Hong Kong’s Value
Hong Kong is an invaluable asset to China. It is also an extraordinary threat. Hong Kong’s economic importance has declined somewhat as mainland cities have become integrated into the global economy, but it serves a critical economic role for China. It is an unmatched avenue for economic relations with the rest of the world that operates under its own laws, distinct from those in China. It can trade under more flexible rules, it can raise foreign capital in different ways, and it permits the movement of essential foreign nationals with greater openness than China. It’s part of China, yet it’s far more integrated with the international economic system than China is. It is a needed interface between China and the world, and losing it would mean losing a critical channel for interacting with the global economy. Things can be done in Hong Kong that can’t be done in China itself, and that is invaluable to Beijing. It would be irrational for the Chinese to make any significant changes there, and Beijing is not irrational.
But the very thing that makes Hong Kong invaluable to China is what makes it so dangerous. Hong Kong faces the world. It also faces China. Chinese citizens are fully aware of the difference between China and Hong Kong. It is more than economics, although economic envy certainly matters. It is also the fact that ideas that are generated in Hong Kong diffuse into China as a whole, particularly the coastal region. Residents of Hong Kong derive their values largely from the British. They expect the right to criticize, to innovate (not only economically), and to adopt hybrid social styles that are part Chinese and part Western.
For a great deal of the post-Deng era, this is precisely what Beijing wanted from Hong Kong. It was a time of innovation – with limits – in China, and the innovative ferment in Hong Kong was welcomed in China. At a time when an economy is surging and transforming, a society needs social and intellectual transformation, too. Hong Kong was one of the more valuable channels for this process of transformation.

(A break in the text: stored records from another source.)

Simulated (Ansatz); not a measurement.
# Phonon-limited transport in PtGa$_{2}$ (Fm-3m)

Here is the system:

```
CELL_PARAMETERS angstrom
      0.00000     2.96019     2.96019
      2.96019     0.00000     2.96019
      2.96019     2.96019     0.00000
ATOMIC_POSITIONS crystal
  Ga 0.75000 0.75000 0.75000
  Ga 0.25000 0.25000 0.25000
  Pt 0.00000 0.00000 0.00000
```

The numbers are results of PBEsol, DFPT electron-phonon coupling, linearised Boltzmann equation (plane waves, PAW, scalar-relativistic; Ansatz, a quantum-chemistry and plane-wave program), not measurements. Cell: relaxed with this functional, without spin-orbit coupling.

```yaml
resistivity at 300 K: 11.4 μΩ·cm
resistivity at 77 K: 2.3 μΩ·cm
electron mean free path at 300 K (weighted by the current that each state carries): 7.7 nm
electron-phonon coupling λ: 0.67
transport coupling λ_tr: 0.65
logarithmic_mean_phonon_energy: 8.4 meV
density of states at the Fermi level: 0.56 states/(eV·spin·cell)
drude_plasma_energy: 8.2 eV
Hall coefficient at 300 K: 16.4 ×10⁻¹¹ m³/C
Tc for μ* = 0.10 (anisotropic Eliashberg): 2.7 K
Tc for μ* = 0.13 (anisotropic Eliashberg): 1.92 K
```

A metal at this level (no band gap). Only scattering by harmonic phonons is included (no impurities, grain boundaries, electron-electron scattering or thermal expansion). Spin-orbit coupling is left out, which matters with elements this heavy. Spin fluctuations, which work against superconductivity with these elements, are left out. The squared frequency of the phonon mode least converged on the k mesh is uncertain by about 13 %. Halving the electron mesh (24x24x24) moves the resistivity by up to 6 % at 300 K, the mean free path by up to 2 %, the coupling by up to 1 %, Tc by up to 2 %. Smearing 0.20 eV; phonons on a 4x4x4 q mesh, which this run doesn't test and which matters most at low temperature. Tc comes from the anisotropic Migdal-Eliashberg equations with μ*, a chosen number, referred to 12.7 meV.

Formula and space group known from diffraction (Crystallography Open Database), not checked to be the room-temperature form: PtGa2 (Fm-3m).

China today is in a very different position than it was a decade ago. The 2008 financial crisis weakened China’s position as an exporter. Since then, it has been striving to increase domestic consumption, bring its financial system under control and manage slower growth without creating political and social crisis. President Xi Jinping is seen as having more power and a greater ability to impose his will on China than any leader since Deng Xiaoping. He has changed the rules of succession, making it possible for him to govern indefinitely, and has carried out systematic purges of opponents and those not aligned with his plans as part of his anti-corruption campaign. It wouldn’t be a stretch to call him a dictator. China’s Central Committee did not appoint a dictator because China was doing well; it appointed one because it was not doing well. It needed radical change, and entrenched interests resisted measures that would introduce such change. Dictators arise in times of crisis, not in times of glorious vistas.
Paying a Political Price
As the Chinese economy tries to rebalance itself, even while facing international pressures from the United States, a key consumer of Chinese goods, doubts about Xi and resistance to his edicts are inevitable. Beijing has imposed significant security measures in China, including facial recognition software that identifies wrongdoers in crowds. Whether such technology works is less important than the fact that people know it is there and dread it. It symbolizes the lengths to which Beijing will go to maintain Chinese stability.
And this is why Hong Kong is so dangerous. It is not fully under Beijing’s control and, therefore, not subject to China’s political and social restrictions. Hong Kong’s advantage is that it is China’s interface with the outside world. But with that comes the possibility that outside values can seep into Hong Kong and, from there, can flow into China itself, particularly that part of China that is the heart of the industrial economy and would like to emulate Hong Kong’s success and values.
China’s imperative is to retain Hong Kong’s economic and commercial value, while limiting the political price. Hence the law on extraditions. It sends a message that Hong Kong can retain its favored economic and commercial status, but that Beijing can still reach in and shut down any political tendency that might increase disaffection in China. It is not a move a secure and confident China would make; it is one an insecure China would make, because it endangers Hong Kong’s economic value, as foreigners may avoid doing business there to avoid being subjected to the new law, to reduce its threat.
The response was too intense to withstand, and Hong Kong’s chief executive, Carrie Lam, backed down, suspending the bill on Saturday, only to see as many as two million people return to the streets again on Sunday anyway. The extradition law is an existential event. Xi is trying to parse the economic and political dimensions of Hong Kong, preserving one and limiting the other. Hong Kong refuses to accept that division both because it values the political dimension and because the dynamism of Hong Kong would disappear without it.
Xi wants the economic value, but he cannot risk the political price. In the not-too-distant future, he will sacrifice much of the former to limit the latter. He can’t afford mass arrests now, but he can’t afford the spread of Hong Kong’s resistance to the rest of China. Dictators live by the sense of their irresistible power. If Hong Kong resists successfully, Xi will be weakened. And he can’t let that happen.